340-Million-Year-Old Tetrapod Footprints Uncovered in UK

Wednesday, December 18, 2019

The 340-million-year-old Hardraw trackway. Image credit: Trustees of the Natural History Museum.

Paleontologists have discovered an ancient tetrapod (land vertebrate) trackway in North Yorkshire, England, dating back to the Carboniferous period. Made about 340 million years ago, it’s the oldest known tetrapod trackway ever found in the United Kingdom.

The Carboniferous trackway was first discovered in 1977 by S.J. Maude near the waterfall Hardraw Force in Wensleydale, the north Yorkshire Dales.

Assigned to the ichnogenus Palaeosauropus, the prints were made by an edpoid temnospondyl, a primitive semiaquatic amphibian.

Temnospondyls were highly successful animals, appearing during the Carboniferous period and evolving over the next 210 million years into a wide variety of forms,” the paleontologists explained.
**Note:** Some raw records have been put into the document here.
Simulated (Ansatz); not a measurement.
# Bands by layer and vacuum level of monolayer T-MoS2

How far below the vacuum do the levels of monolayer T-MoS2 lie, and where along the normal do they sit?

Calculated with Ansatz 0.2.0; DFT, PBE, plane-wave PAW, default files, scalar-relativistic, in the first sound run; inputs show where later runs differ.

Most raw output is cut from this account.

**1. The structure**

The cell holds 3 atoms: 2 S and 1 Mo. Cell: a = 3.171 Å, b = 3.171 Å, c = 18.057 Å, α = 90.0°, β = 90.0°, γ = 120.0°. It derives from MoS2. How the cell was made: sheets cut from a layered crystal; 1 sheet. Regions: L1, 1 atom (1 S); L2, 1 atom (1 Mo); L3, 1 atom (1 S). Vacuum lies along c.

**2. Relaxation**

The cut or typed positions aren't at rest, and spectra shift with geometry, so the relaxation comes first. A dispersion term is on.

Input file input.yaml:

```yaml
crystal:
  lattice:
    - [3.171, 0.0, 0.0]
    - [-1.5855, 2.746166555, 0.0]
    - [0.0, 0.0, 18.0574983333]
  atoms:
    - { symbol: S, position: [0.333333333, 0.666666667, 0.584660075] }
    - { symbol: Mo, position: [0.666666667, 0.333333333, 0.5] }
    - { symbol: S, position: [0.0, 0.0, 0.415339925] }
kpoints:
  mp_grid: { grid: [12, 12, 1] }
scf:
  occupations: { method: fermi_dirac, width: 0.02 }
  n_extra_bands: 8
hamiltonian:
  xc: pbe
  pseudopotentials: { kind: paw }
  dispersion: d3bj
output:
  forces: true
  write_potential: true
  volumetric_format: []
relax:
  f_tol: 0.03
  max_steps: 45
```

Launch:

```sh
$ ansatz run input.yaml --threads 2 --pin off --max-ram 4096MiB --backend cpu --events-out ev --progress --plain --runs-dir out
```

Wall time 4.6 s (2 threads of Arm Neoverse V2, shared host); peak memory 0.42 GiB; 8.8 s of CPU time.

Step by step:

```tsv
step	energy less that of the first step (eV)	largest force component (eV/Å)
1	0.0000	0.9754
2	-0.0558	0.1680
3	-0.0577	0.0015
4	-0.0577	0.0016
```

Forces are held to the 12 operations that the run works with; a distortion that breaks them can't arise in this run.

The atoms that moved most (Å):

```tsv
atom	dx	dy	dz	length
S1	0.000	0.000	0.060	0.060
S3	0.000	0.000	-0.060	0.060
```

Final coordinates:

“While some were about the same size as modern-day amphibians many grew to enormous sizes.”

“Some of these things were large crocodile-like animals at least two meters long with big heads,” said Dr. Angela Milner, a researcher in the Department of Earth Sciences at the Natural History Museum, London.

“They have been nicknamed by some of my colleagues as croco-manders, because they look like a crocodile but had the same lifestyle and walked the same way as salamanders.”

In order to better visualize the Hardraw trackway, Dr. Milner and colleagues 3D scanned the specimen.

“We used scanning and photography to make a 3D digital model, allowing us to better visualize and identify the footprints and invertebrate traces,” explained Hannah Bird, a researcher with Dudley Museum and assistant curator of Carboniferous specimens at the Virtual Natural History Museum.

“Determining whether individual prints were made by hands or feet, as well as the direction of movement, certainly proved troublesome at times but we were finally able to reconstruct how this amphibian might have moved in life.”

“It was revealed that the edpoid walked across the sandy bed of river delta along with contemporary invertebrate animals including arthropods, worms and mollusks.”

The team’s paper was published in the Journal of the Geological Society.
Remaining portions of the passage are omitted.